WASHINGTON Sen. Arlen Specter is a Pennsylvania Republican who favors keeping abortion legal. Sen. Sam Brownback is a Kansas Republican who wants to outlaw it. But both senators came away from meetings with Supreme Court nominee Samuel Alito reassured about his views on the controversial issue.
Specter, chairman of the Senate Judiciary Committee, said he was impressed by Alito’s respect for the right to privacy and the value of legal precedent, both factors that weigh against overturning the right to abortion. Brownback came away feeling that Alito “is open to review of cases,” something that raises the hopes of those who want the Supreme Court to void its 1973 Roe v. Wade decision that made abortion legal nationwide.
As Alito makes the rounds on Capitol Hill meeting with senators who will vote on confirming him as the replacement for retiring Justice Sandra Day O’Connor, a swing vote on abortion and other controversies he has achieved an unusual political feat.
The veteran federal appeals court judge has managed so far to impress conservatives without losing the support of moderates who disagree with them on such issues as abortion, affirmative action, the environment and the role of religion in public life all of which are likely to come before the Supreme Court. Georgetown University law professor Paul Rothstein said “everybody has a hope that he will do the right thing,” even though they don’t agree on what that is.
Alito’s ability to maintain the support of Senate centrists will be key to winning his confirmation vote, now scheduled for January.
Some leading Democrats, including Senate Minority Leader Harry Reid of Nevada and senior Judiciary Committee members Joseph Biden of Delaware and Edward Kennedy of Massachusetts, began ratcheting up criticism of Alito before the Senate left town Nov. 18 for a three-week recess.
The senators said they were troubled by the release of a 1985 application that Alito made for a Justice Department promotion in which he said he was proud of his efforts to outlaw the use of racial quotas and abortion.
So far, however, most of the more than four dozen senators representing different parties and political philosophies have emerged from their meetings with Alito convinced he sympathizes with them.
Abortion opponent Mike DeWine, a Republican senator from Ohio, said after meeting Alito that he was “comfortable” with President Bush’s choice. But so did Sen. Lisa Murkowski, an Alaska Republican who voted during the last congressional session in favor of a non-binding resolution stating that the Roe v. Wade decision was “appropriate and secures an important constitutional right.”

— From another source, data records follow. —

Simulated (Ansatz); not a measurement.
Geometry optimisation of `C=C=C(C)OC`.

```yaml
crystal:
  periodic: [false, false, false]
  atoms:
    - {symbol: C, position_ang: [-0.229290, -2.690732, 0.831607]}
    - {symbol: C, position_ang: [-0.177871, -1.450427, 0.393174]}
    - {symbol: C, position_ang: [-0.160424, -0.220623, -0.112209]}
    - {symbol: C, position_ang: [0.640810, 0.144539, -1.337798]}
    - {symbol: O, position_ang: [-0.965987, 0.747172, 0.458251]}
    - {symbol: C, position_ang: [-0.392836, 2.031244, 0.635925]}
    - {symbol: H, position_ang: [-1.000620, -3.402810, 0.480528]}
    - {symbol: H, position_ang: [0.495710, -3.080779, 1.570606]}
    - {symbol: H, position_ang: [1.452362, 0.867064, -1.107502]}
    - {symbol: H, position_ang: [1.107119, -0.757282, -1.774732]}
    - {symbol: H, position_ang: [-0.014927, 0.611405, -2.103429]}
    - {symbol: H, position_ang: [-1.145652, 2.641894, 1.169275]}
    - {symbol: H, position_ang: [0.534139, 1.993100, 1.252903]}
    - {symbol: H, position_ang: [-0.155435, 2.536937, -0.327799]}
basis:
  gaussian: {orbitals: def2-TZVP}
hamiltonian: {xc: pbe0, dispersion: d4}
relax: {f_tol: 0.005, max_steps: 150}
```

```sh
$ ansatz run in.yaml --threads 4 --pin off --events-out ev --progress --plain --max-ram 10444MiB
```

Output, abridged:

Sen. Ben Nelson, a centrist Democrat from Nebraska, left a meeting with Alito convinced the Supreme Court nominee would not “take a hammer and chisel against existing law.” But Sen. Rick Santorum, a conservative Republican from Pennsylvania who would like to do exactly that with some Supreme Court rulings on abortion and public prayer, said he’s leaning toward voting to confirm Alito because he likes his judicial philosophy.
Sen. Olympia Snowe, a Maine Republican who supports abortion rights, said that while Alito “did not repudiate” his 1985 job application, in which he said he was “particularly proud” of his efforts to outlaw racial quotas and abortion, he seemed “sincere” when he told her he approaches such issues differently as a judge.
Former attorney general Edwin Meese, who was Alito’s boss in 1985, argued that the views he expressed then were “mainstream.” Meese is now working for Alito’s confirmation.
Some conservative activists say they’re not concerned that Alito is winning praise from some lawmakers who disagree with them. “The more we learn about Judge Alito, the fewer reservations we have about him,” said Tom McCluskey of the Family Research Council, which opposes abortion.
Jan LaRue of Concerned Women for America, another group opposed to abortion, said she isn’t sure what Alito would do if asked to rule on an abortion case. But she added: “I do trust him to do the right thing for the right reasons.”
Critics on the left accuse Alito, a judge for 15 years on the Philadelphia-based 3rd U.S. Circuit Court of Appeals, of trying to hide his conservatism to win over the centrist senators he needs to be confirmed.
“He’s trying to give both sides comfort,” said Nancy Zirkin of the liberal Leadership Conference on Civil Rights. “There is a lot of nodding and winking going on here.”
Senators should be wary of “what seems reassuring on the surface,” says Marcia Greenberger of the National Women’s Law Center, a group that advocates for women’s legal rights, “especially when senators looking for diametrically opposed impressions claim they have received them.”
“I think someone of giant legal intellect really doesn’t make up his mind how he’d rule until he gets faced with a case,” Rothstein said.
That argument worked for Bush’s first Supreme Court nominee, John Roberts, who won Senate confirmation in September. But Rothstein predicts it may be a harder sell for Alito. Roberts replaced the late Chief Justice William Rehnquist, a reliably conservative vote. Alito would succeed O’Connor, who has often cast the deciding vote on key issues. “The heat is turned up a bit more, because this is the second one,” Rothstein said. “One (nominee) couldn’t make a cataclysmic difference. But the second one could.”